The art of goaltending at the NHL level is a tricky thing. One year, you can look like a world-beater. The next year, you’re whiffing on 50-foot shots and digging holes your offense can’t pull you out from.
Netminding in hockey is like pitching in baseball. When you have it, the world’s your oyster, and when you don’t, you’re going to lose far more than you win.
Compounding the highs and lows of goalies is the NHL’s salary cap. And this season, you can see why most of the league’s GMs are loath to hand out long-term contracts, even to those goalies who have excelled for lengthy stretches. The upside may well be that you have cost certainty in arguably your most crucial position, but the downside can hamstring your franchise for years and years.
For example, look no further than the Florida Panthers and veteran goalie Sergei Bobrovsky. The 34-year-old has gotten off to a miserable start to the season, posing a 3.84 goals-against average and .878 save percentage in 12 appearances. In his past four losses, Bobrovsky has allowed 20 goals, including six in Tuesday’s loss to the Calgary Flames.

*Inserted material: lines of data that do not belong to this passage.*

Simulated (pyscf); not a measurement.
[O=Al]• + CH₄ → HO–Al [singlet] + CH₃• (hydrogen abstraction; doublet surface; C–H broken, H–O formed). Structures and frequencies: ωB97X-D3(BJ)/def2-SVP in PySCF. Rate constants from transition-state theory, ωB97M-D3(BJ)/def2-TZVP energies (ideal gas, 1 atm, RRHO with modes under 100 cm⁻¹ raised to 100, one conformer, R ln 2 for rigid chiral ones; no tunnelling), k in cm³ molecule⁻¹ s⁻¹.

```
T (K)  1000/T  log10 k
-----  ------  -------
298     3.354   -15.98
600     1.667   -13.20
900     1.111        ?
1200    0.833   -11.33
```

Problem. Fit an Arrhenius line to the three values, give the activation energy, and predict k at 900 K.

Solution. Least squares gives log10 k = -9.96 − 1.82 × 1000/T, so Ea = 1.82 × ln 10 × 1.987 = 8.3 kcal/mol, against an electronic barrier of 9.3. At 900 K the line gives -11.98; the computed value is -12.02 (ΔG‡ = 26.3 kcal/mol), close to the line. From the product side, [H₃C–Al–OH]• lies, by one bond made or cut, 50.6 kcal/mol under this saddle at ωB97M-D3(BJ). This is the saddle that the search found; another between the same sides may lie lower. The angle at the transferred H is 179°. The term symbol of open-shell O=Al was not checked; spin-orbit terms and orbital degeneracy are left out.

And the worst part – he’s under contract for three more seasons after the current campaign at a $10-million cap hit. Effectively, he’s untradeable, and a buyout would still hurt them as it would carry a $6.66 million hit for the next three seasons and a hit of $1.66 million for three years after that. The Panthers are stuck with Bobrovsky, for better and for worse, and right now, it’s for worse.
Similarly, the Edmonton Oilers have a goaltending problem with first-year Oiler Jack Campbell, who signed a five-year, $25-million deal this past summer.
Campbell’s individual numbers (including a 4.05 GAA and .875 SP) are brutal, and he’s tied to their cap through the 2026-27 season.
Further west, two of the three California NHL teams also have goalies with subpar individual metrics and contracts that are next-to-impossible to move.
The Anaheim Ducks employ 29-year-old John Gibson, and he has a 4.00 GAA and .894 SP in 18 appearances while carrying a $6.4 million cap hit through 2026-27.
The Los Angeles Kings are in the final season of a 10-year deal with veteran Jonathan Quick that carries a $5.8 million hit. Unless the Ducks or Kings are willing to retain a large chunk of those salaries, they’re bound together for the remainder of the contracts.
Now, there are a handful of goaltending contracts that look good, but it’s no coincidence that most of them are for four years at maximum. In Boston, for instance, Linus Ullmark is thriving on the ice, and he’s got a cap hit of $5 million for only two years after this season. In Detroit, Red Wings GM Steve Yzerman got Ville Husso to agree to a three-year pact for a total of $14.25 million.
On Long Island, star goalie Ilya Sorokin is in Year 2 of a three-year, $12-million deal that is one of the NHL’s best bargains. The same goes for Jake Oettinger in Dallas; he signed a three-year, $12-million deal that the Stars are very pleased with.
And in Manhattan, Rangers goalie Igor Shesterkin is in the second year of a four-year, $22.67 million contract that makes him relatively underpaid.
There are exceptions, of course. In Winnipeg, superstar Connor Hellebuyck is enjoying a bounce-back season, and he’s in the second-to-last season of a six-year, $37-million contract.
And in Tampa Bay, Lightning superstar Andrei Vasilevskiy is in the third year of an eight-year, $76-million contract. Vasilevskiy has wobbled this season, but he showed his value as the Bolts’ MVP in their long post-season run last spring. Still, the 28-year-old Russian will be 33 by the time his contract expires, and by then, he may be a significantly diminished asset.
With all that said, it’s understandable why GMs like Kyle Dubas in Toronto and Chris MacFarland in Colorado were respectively willing to allow Campbell and Stanley Cup-winner Darcy Kuemper to leave via unrestricted free agency. Bogging down their cap situation at a position that can fluctuate drastically is a luxury teams can’t afford.
If they can find a goalie who’ll accept a three-year contract and give them more or less the same performance between the pipes, they can use more of their cap space in other areas. Cap management is everything in the modern-day NHL, and goalies can turn out to be one of the biggest pitfalls any GM faces.
At the time, it might have made sense for the Panthers to sign Bobrovsky for a full decade, but for a while now, there’s been buyer’s remorse over that deal in South Florida. More than a few people in Edmonton are also regarding Campbell’s contract as a negative, and he’s only been there a couple of months.
The teams that hand out shorter contracts to goalies may wind up paying more per year, but the commitment they have to their netminder can’t blow up in their faces the way many of those commitments have.
And so, if you see a five-to-eight-year goalie contract handed out by your favorite team, you should worry. The comfort of locking up a goalie may seem like a good idea in the early days of a contract, but in very short order, it can turn into a nightmare.